8. Burden of Proof. In connection with any determination by the Reviewing Party or otherwise as to whether
Indemnitee is entitled to be indemnified or to contribution hereunder the burden of proof shall be on the Company to establish that
Indemnitee is not so entitled.
9. No Presumptions. For purposes of this Agreement, the termination or conclusion of any claim, action, suit or
proceeding, by judgment, order, settlement (whether with or without court approval) or conviction, or upon a plea of nolo contendere,
or its equivalent, shall not create a presumption that Indemnitee did not meet any particular standard of conduct or have any particular
belief or that a court has determined that indemnification is not permitted by applicable law. In addition, neither the failure of the
Reviewing Party to have made a determination as to whether Indemnitee has met any particular standard of conduct or had any
particular belief, nor an actual determination by the Reviewing Party that Indemnitee has not met such standard of conduct or did not
have such belief, prior to the commencement of legal proceedings by Indemnitee to secure a judicial determination that Indemnitee
should be indemnified under applicable law shall be a defense to Indemnitee's claim or create a presumption that Indemnitee has not
met any particular standard of conduct or did not have any particular belief.
6
10. Nonexclusivity, Etc. The rights of the Indemnitee hereunder shall be in addition to any other rights Indemnitee may
have under the Company's By-Laws or the Delaware General Corporation Law or otherwise. To the extent that a change in the
Delaware General Corporation Law (whether by statute or judicial decision) permits greater indemnification by agreement than would
be afforded currently under the Company's By-Laws and this Agreement, it is the intent of the parties hereto that Indemnitee shall
enjoy by this Agreement the greater benefits so afforded by such change.
11. Liability Insurance. To the extent the Company maintains an insurance policy or policies providing directors' and
officers' liability insurance, Indemnitee shall be covered by such policy or policies, in accordance with its or their terms, to the
maximum extent of the coverage available for any Company director or officer.

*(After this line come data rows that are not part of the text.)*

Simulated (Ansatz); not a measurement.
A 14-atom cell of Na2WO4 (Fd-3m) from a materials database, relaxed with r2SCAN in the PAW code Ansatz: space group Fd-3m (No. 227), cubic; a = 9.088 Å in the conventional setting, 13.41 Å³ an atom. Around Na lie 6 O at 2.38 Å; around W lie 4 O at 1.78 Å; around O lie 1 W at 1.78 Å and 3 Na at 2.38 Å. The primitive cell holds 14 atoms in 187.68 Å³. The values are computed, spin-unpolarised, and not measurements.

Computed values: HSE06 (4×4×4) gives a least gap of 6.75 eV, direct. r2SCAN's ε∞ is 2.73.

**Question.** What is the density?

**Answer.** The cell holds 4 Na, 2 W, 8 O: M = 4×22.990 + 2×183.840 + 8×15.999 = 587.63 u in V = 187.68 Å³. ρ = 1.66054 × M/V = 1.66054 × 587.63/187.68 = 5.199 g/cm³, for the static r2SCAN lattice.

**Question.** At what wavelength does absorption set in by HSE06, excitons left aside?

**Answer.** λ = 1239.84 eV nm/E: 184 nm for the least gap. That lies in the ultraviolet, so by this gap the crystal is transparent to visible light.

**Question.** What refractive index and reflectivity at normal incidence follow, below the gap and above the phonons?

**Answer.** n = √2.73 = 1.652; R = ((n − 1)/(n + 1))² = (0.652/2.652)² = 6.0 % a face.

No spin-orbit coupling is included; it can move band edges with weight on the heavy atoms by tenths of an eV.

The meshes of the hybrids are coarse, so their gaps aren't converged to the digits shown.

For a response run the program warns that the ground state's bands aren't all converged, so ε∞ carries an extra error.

12. Period of Limitations. No legal action shall be brought and no cause of action shall be asserted by or in the right of
the Company against Indemnitee, Indemnitee's spouse, heirs, executors or personal or legal representatives after the expiration of two
years from the date of the occurrence of the events leading to such cause of action, and any claim or cause of action of the Company
shall be extinguished and deemed released unless asserted by the timely filing of a legal action within such two-year period; provided,
that if any shorter period of limitations is otherwise applicable to any such cause of action such shorter period shall govern.
13. Amendments, Etc. No supplement, modification or amendment of this Agreement shall be binding unless executed
in writing by both of the parties hereto. No waiver of any of the provisions of this Agreement shall be deemed or shall constitute a
waiver of any other provisions hereof (whether or not similar) nor shall such waiver constitute a continuing waiver.
14. Subrogation. In the event of payment under this Agreement, the Company shall be subrogated to the extent of such
payment to all of the rights of recovery of Indemnitee, who shall execute all papers required and shall do everything that may be
necessary to secure such rights, including the execution of such documents necessary to enable the Company effectively to bring suit
to enforce such rights.
15. No Duplication of Payments. The Company shall not be liable under this Agreement to make any payment in
connection with any Claim made against Indemnitee to the extent Indemnitee has otherwise actually received payment (under any
insurance policy, By-Law or otherwise) of the amounts otherwise indemnifiable hereunder.